The FCC has voted to confirm that a local franchise authorities (LFA) ability to regulate cable service does not extend to broadband and other non-cable services, and that in-kind commitments those authorities get from providers as part of franchise agreements count toward the 5% franchise fee cap, with the exception of providing public, educational and government (PEG) channels.
The FCC is also asking for input on whether it should extend the prohibition on LFA regulation to state franchises and state regulations.
That is according to the FCC, which deleted the item, a Notice of Proposed Rulemaking, from its agenda for a Sept. 26 vote at the public meeting, saying it had already been adopted. The FCC still has to vote on those a final order, but with the majority in favor, that will almost certainly happen.
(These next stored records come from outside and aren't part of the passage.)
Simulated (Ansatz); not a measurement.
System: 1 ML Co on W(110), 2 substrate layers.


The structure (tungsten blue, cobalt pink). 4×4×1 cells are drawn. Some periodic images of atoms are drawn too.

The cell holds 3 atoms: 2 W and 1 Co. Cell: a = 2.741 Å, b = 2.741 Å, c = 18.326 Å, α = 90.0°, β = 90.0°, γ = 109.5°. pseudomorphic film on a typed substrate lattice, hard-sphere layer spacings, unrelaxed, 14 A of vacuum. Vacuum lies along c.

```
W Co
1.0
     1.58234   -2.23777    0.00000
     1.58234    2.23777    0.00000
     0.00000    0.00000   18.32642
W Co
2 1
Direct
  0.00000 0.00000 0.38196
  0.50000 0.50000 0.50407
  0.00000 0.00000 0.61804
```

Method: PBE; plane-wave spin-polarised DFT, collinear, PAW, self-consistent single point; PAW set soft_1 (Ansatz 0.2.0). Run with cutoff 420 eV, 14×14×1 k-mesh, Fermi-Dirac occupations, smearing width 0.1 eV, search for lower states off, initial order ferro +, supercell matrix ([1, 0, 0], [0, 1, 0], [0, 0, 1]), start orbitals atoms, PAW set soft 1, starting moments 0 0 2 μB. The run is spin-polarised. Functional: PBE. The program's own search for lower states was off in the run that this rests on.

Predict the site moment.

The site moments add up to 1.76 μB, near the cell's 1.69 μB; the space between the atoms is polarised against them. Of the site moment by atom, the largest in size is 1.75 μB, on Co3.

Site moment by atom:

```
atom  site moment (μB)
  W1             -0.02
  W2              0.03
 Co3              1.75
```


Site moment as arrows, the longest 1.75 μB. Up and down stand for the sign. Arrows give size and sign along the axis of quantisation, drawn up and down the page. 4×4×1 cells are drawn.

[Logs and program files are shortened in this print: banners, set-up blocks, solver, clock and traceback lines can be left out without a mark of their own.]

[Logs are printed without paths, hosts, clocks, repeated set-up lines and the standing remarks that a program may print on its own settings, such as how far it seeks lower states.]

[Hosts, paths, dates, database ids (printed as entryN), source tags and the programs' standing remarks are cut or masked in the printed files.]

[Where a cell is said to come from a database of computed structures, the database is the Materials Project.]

The Free State Foundation whose supporters include major media companies, had hailed the FCC's planned Sept. 26 vote on an item regarding local franchising authorities (LFAs) as important pushback on localities trying to re-regulate internet access.
In Montgomery County, Md., v. FCC, the Sixth Circuit Court of Appeals last year found that the FCC could not use its mixed-use rule to bar LFAs from requiring franchisees to provide non-cable services because that would appear to prevent LFAs from regulating institutional networks, which statute clearly allows them to do.
The court also concluded that the FCC had not sufficiently justified why it had expanded its definition of franchise fees to include non-cash requirements by LFAs and thus count toward the 5% cap on franchise fees.
The court vacated those portions and remanded them back to the FCC for action, if necessary.
The FCC has now responded to the court by telling the court that the "mixed-use network ruling should be applied to prohibit LFAs from using their video franchising authority to regulate non-cable services offered over cable systems by incumbent cable operators," which includes internet access services, and clarifying that they can still regulate institutional networks.
The FCC decision should help in its pushback on state and localities trying to re-regulate internet access services.
Following the FCC's decision last fall to reclassify ISPs as information services and eliminate the rules against blocking, throttling or paid prioritization of internet access, various states and localities have been trying to restore the rules for their own state's internet customers, including through state laws and executive orders. That comes despite the FCC's assertion that states are preempted from trying to undo that deregulation by regulating the internet.
Local franchising authorities trying to tie broadband regs to traditional video service franchises is another potential flashpoint the FCC move would try to head off with the vote.
The FCC launched the revamp of local franchising rules in 2006 to make sure localities were not "unnecessarily refusing" to award cable franchises to new entrants. In its first order, it eased the franchise path for those new entrants by, among other things, putting a shot clock on local franchise negotiations, limiting build-out requirements and franchise conditions, and capping public and government access channel investments.
It then issued a second Report and Order that extended most of those new rules to incumbent cable operators as well when their franchises came up for renewal, concluding that "to promote the federal goals of enhanced cable competition and accelerated broadband development, the Commission's rules regarding the local franchising process should be extended to incumbent cable operators."
“Chairman Pai and the Commission deserve credit for proposing this rulemaking to preserve a free market environment for broadband," said Free State senior fellow Seth Cooper. "Congress has designated information services such as broadband for non-regulated or light-touch treatment. The Commission's proposed rulemaking clarifies that local governments cannot leverage their cable franchising authority to regulate broadband services. This will help shore up important limits on local government regulation set out in the Communications Act.”